Anyone familiar with American politics over the last six years knows the important role the Vietnam trope has played in the Iraq debate. A search for New York Times articles in which "Iraq" appears within ten words of "Vietnam" brings up 989 hits between January 1, 2002, and August 24, 2007. Until this speech, the president had rejected comparisons between Iraq and Vietnam, so one might think those Iraq critics who have used the Vietnam analogy in the past would welcome Bush's admission of a parallel, however limited, between the two wars. But one would be incorrect, because apparently the only legitimate lessons from Vietnam are those that conform to the antiwar worldview.

Bush's argument is uncharacteristically constrained. He acknowledged that Vietnam is a "complex and painful subject for many Americans." He conceded that the "tragedy of Vietnam is too large to be contained in one speech." He recognized that "there is a legitimate debate about how we got into the Vietnam War and how we left." Yet he also cautioned that "one unmistakable legacy of Vietnam is that the price of America's withdrawal was paid by millions of innocent citizens whose agonies would add to our vocabulary new terms like 'boat people,' 'reeducation camps,' and 'killing fields.'"

In Bush's view, there is a second "unmistakable legacy" of American withdrawal from Vietnam--or, perhaps more accurately, of the cessation of American aid to the South Vietnamese government in 1975, which guaranteed the North's victory. (American combat troops left Vietnam in 1973.) This second legacy, Bush said, can be heard "in the words of the enemy we face in today's struggle--those who came to our soil and killed thousands of citizens on September 11, 2001." Bush quoted from statements that Osama bin Laden and Ayman al-Zawahiri have made about how America's defeat in Vietnam exposed it as a weak power. "Here at home," the president concluded, "some can argue that our withdrawal from Vietnam carried no price to American credibility--but the terrorists see it differently."

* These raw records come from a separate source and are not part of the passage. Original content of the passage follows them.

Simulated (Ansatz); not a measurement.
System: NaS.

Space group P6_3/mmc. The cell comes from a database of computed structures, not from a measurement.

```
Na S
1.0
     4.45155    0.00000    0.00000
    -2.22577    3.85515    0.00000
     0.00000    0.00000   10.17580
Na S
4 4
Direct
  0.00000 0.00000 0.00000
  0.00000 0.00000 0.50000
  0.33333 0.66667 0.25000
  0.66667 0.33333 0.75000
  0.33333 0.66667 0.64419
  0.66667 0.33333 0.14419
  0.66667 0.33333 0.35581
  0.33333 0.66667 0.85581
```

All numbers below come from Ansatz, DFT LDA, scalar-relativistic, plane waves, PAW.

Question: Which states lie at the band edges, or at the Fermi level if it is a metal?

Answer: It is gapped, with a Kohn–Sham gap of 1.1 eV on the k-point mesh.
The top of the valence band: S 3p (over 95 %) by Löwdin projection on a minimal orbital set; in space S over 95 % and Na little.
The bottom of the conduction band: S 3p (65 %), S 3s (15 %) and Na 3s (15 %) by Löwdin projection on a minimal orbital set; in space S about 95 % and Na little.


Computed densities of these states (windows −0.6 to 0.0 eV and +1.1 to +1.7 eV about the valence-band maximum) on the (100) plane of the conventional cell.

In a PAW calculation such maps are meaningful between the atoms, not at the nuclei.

In what may have been the oddest response to the VFW speech, Hillary Clinton did not even mention Bush's reference to Vietnam: "The surge was designed to give the Iraqi government time to take steps to ensure a political solution to the situation," Clinton said. "It has failed to do so. . . . We need to stop refereeing the war, and start getting out now." (What made Clinton's response especially odd was that 48 hours earlier she had told the VFW that the surge was showing signs of progress.) Barack Obama at least acknowledged "the disastrous consequences described by President Bush," but argued that they are "already in motion" and that "there is no military solution to Iraq's problems." America is powerless to stop the killing.

Speaking chronologically, of course, Obama's argument makes no sense. An event cannot have consequences before it occurs. In his speech, Bush warns that "if we were to abandon the Iraqi people," then the global jihadist movement "would be emboldened," "gain new recruits," and perhaps establish a "safe haven" from which it could launch attacks on America. Now it's possible that Bush is wrong about these consequences. But we wouldn't know whether he is until after America has left--something that has not happened and is unlikely to happen as long as he is president.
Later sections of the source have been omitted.